A two-contessa evening is charming indeed

Candlelight, troubadours and the Grand Canal -- splendidissmo!


It is never a good thing to be late for a dinner party, especially if the invitation reads: "Dinner with music in the Renaissance Garden and Palace on the Grand Canal, Palazzo Bernardo Nani, hosted by Contessa Elisabetta Lucheschi."

After all, it is not every day that one dines with a contessa.

This thought is very much on the mind of an American in Venice -- we shall call her Signora S. -- as she hurries to catch the private motor launch that will take her to the Hotel Cipriani. It is at the "Cip," as the hotel is called by the cognoscenti (and by Signora S. since hearing an Armani-clad man on the plane praise the "Cip") that she is to meet Robert Wilk, an American who lives in Venice and often organizes such dinners and events for small groups. He has given Signora S. instructions to catch the launch at the edge of Piazza San Marco. "If it's not there, just dial the phone and ask the hotel to send it for you."

Frankly, she could not imagine it: The "Cip" sending its private motor launch to pick up Signora S.! Even now, as she lifts the receiver at the private pier and hears a voice on the other end say, "Pronto" -- which she knows from studying her "Harrap's Italian Vocabulary, 6000 Words and Phrases in 65 Subject Areas" means "Hello" -- the whole scenario seems unreal. Haltingly, she asks that a launch be sent for her.

Without missing a beat the answer comes back, in English: "We provide to send it right away, Signora."

Within minutes, the elegant little wooden launch arrives, and the skipper of the vessel helps the Signora on-board. Leaping from dock to boat, Signora S. makes a mental note: Must never wear stiletto heels again in Venice unless, of course, one is having dinner with a contessa.

Smooth ride

Within minutes the beautiful gardens and pool of the Hotel Cipriani rise, like a mirage, from the shimmering waters of the lagoon. After thanking il capitano for the extremely kind and most wonderfully pleasant ride -- everyone is so gracious in Venice that it has inspired Signora S. to new heights of verbal ingratiation -- she walks through a winding path of flowers and enters the lobby.

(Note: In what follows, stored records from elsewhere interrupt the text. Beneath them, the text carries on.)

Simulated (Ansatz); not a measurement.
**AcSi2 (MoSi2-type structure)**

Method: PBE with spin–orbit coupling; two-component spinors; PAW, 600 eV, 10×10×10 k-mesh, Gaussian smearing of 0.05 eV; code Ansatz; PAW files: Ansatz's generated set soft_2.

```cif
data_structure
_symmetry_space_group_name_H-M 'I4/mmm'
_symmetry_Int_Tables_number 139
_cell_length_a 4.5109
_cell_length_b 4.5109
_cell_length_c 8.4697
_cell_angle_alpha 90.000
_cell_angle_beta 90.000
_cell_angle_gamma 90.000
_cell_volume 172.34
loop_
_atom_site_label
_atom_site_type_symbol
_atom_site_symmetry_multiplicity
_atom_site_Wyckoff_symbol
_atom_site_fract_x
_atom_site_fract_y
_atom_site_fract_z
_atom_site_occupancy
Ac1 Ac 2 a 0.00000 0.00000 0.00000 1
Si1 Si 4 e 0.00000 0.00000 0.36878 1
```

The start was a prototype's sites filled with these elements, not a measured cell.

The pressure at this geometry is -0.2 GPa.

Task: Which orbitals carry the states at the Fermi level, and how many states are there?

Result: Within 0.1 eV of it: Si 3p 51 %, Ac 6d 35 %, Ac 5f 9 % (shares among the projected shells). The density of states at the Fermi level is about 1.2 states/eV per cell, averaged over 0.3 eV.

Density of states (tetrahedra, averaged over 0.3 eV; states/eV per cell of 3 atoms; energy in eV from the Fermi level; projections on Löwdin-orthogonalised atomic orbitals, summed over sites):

Inside she spots Robert, a tall, graceful man who bears a striking resemblance to Peter O'Toole. After greeting Signora S. with a quick kiss on each cheek, Robert introduces her to the other guests. He then leads the assemblage onto another private launch. Soon they are in the fabled Grand Canal -- the great S-shaped body of water that divides Venice in half -- headed for dinner at the 15th-century Palazzo Bernardo Nani.

Signora S. loves the idea of living in a house with a name. She once gave serious thought to naming her home in Baltimore; something along the lines of Residenzia Favorita. It had seemed a bit pretentious at the time, but perhaps she abandoned the idea too hastily, Signora S. thinks now, as she passes palazzo after palazzo, all named, like children.

But as the launch approaches la contessa's palazzo -- passing first under the Ponte dell' Accademia, one of only three bridges spanning the Grand Canal -- all thoughts of houses and children disappear. Realizing this is a night to be remembered, Signora S. steps fully into the moment.

And what a moment!

It is like a fairy tale remembered from childhood: The waters of the canal alive with ribbons of shimmering light cast by a sun about to set; two uniformed doormen waiting to help the guests disembark at the private landing pier; three troubadours serenading their visitors as they pass through the vaulted entry hall to the lush garden behind the palace -- a Venetian treasure never seen by tourists from the canal.

Waiting in the garden is a tall patrician-looking woman with short white hair that waves back like wings from her Roman face. Dressed in black, a cashmere shawl thrown around her shoulders, she is the picture of simple elegance. "It is just the way I imagined la contessa would look!" Signora S. whispers to Robert.

"She is a contessa," Robert whispers back, "but not our hostess, Contessa Lucheschi. Her name is Tudy Sammartini and she is an expert on Venetian gardens."

A two-contessa evening! It is beyond Signora S.'s wildest dreams. In a celebratory mood, she accepts a glass of champagne served under an arbor covered with wisteria blooms. "The vines are hundreds of years old," Contessa Sammartini says.

The co-author of a book, "Secret Gardens in Venice," the witty contessa who, like Signora S., often ends a thought by adding the words "blah, blah, blah," conducts a tour of the garden. The yellow roses tumbling down a wall, she says, "are mid-19th-century roses." And the palm tree in the center of the walled, 100-foot-long garden is "the tallest palm tree in Venice." She explains that it is Venice's "micro-climate that allows us to have everything -- from palm trees to red maples."